Kiteloops you need to know - Ride with Blake

Kiteboarding Trick tips for all levels. The ultimate kiteloop playlist This is our first video in the ultimate kiteloop playlist. In this overview of our next season we'll show you the three kiteloops you need to know and 5 of our favorite kiteloop based tricks.

Part one: Understanding the loop

Before you attempt a trick, it’s important to understand what you are trying and to be able to visualize yourself doing it. A kiteloop is a full rotation of the kite in the wind window where it generates extra power and pulls you downwind. The extra speed and downwind pull makes the kite more powerful, so make sure always to point downwind and not hold an edge against the kite.
Think about which way the kite will travel depending on the direction you send it into a loop. You can send the kite into a loop and release it in different places throughout the wind window. For instance, if you continue holding the bar after the kite has made a complete loop, then it will continue into a second loop. Knowing when to release the loop is also a very important concept to understand.
Steering a kite is simply the lengthening and shortening of the two lines. The line that is shorter is the pivoting point of where the kite will loop. The harder you pull it and the longer you hold will determine the speed and direction of the loop. Pulling in on the bar will make the kite steer and pull harder, so once the kite makes a complete loop you can sheet out on the bar, making the kite launch into the air and catch you. If you keep the bar pulled in after the loop, the kite may stall and drop you into the water.  

Controlling the kite

Practice your first kiteloops with a small kite in light winds, just enough to keep the kite flying. If you have a trainer kite then that’s an even better way to start. Widen your grip on the bar for extra leverage and faster steering of the kite. If you keep your hands close together, it will be harder to get the loop quickly around. A tighter loop will give less pull; a wider loop will generate more pull. In order to make the kite do a loop, you are going to have to pull in hard on one side of the bar and hold it until the kite makes a complete rotation.
Think of it as riding a bike: the harder you turn the handlebars, the tighter the turn. If you twist the handlebars like a steering wheel, then you will probably fall over and the bike won’t turn. So remember to pull hard on the bar and hold it until you have completed the entire loop.
Now that you understand what a kiteloop is and how to control it, it’s time to learn the different kinds of loops and how they apply. There are many ways to use a kiteloop, and not all require you to jump or be in the air. Don’t let the term “kiteloop” scare you out of giving it a try. Everyone has accidentally looped their kite before, so if you can understand how it works and use it to your advantage, then why not give it a try?

The Downloop 

The simplest of all is a downloop. The reason this is the easiest is because it is not a full loop and can pull you into a water start or transition. If you pull a downloop too early, it won’t yank you like a regular kiteloop. Remember that downloops are front hand, and kiteloops are backhand. Looping the kite the same way you’re going on the way down is a downloop.
You can use downloops for water starts, transitions, or jumps, which is especially helpful in light winds. For water starts, rather than sending the kite from the zenith, you can pull it into a downloop which maximizes the wind window and gives you a much greater pull out of the water. For a transition, you simply put the kite high, pull hard on your front hand, let off your edge, follow the kite, and sheet out when the kite is traveling the other direction. Downloops are best used for transitional jumps and turns.  
If you can already ride upwind and jump, this is where you'll want to start. Downloop transitions are the perfect way to get used to looping. We recommend doing them right after landing a jump or even halfway through a rotation. This will get get you acclimated to doing your first kiteloop-based tricks. Stand by; we have a couple videos planed to help you progress into these. Kiteloops can be intense. 
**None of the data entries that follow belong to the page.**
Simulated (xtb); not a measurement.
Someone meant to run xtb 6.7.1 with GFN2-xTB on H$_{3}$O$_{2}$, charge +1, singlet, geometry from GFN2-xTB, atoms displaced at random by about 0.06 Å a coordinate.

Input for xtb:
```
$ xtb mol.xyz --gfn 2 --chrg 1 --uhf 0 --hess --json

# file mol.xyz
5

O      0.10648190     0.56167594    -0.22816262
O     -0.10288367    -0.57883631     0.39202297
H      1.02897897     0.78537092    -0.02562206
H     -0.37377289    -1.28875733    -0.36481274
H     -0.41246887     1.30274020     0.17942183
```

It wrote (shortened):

The biggest difference with a kiteloop is that it is pulled with the backhand and loops in the direction you’re going. Once you learn the kiteloop it will change the way you kiteboard forever.
The easiest way to try a kiteloop for the first time is either on a trainer kite or an underpowered body drag. Walk or body drag in the direction where your strong hand is the back hand. Quickly send the kite, slightly sheeted out, pull in hard on your back hand when the kite reaches the zenith, hold it all the way through 'til it makes a complete rotation, then sheet out.
This will pull you hard downwind, so make sure to be ready to follow the pull of the kite; never hold an edge against a loop. Once you get comfortable and understand how it works, try a kiteloop with a waterstart and make sure to follow the pull of the kite as it takes you, and point your board downwind. Next is the jumping kiteloop, and before you know it you’ll be doing backroll kiteloops! The earlier you start your kiteloop, the more power that is available to you. 

Heli loops

Heli loops are used as a tool for soft and smooth landings after a jump. Different than a kiteloop because they have no power, heli loops are pulled after you reach the peak of your jump, and as you are descending it catches you. A heli loop is a vertical loop rather than a directional loop. It pulls you up, and if timed properly can lift you back up into the air, hence the name “heli” loop.
The key difference to remember between a kiteloop, which gives you a strong pull, and a heli loop, which doesn't give you any power, is that a strong kiteloop is pulled before you reach the top of your jump.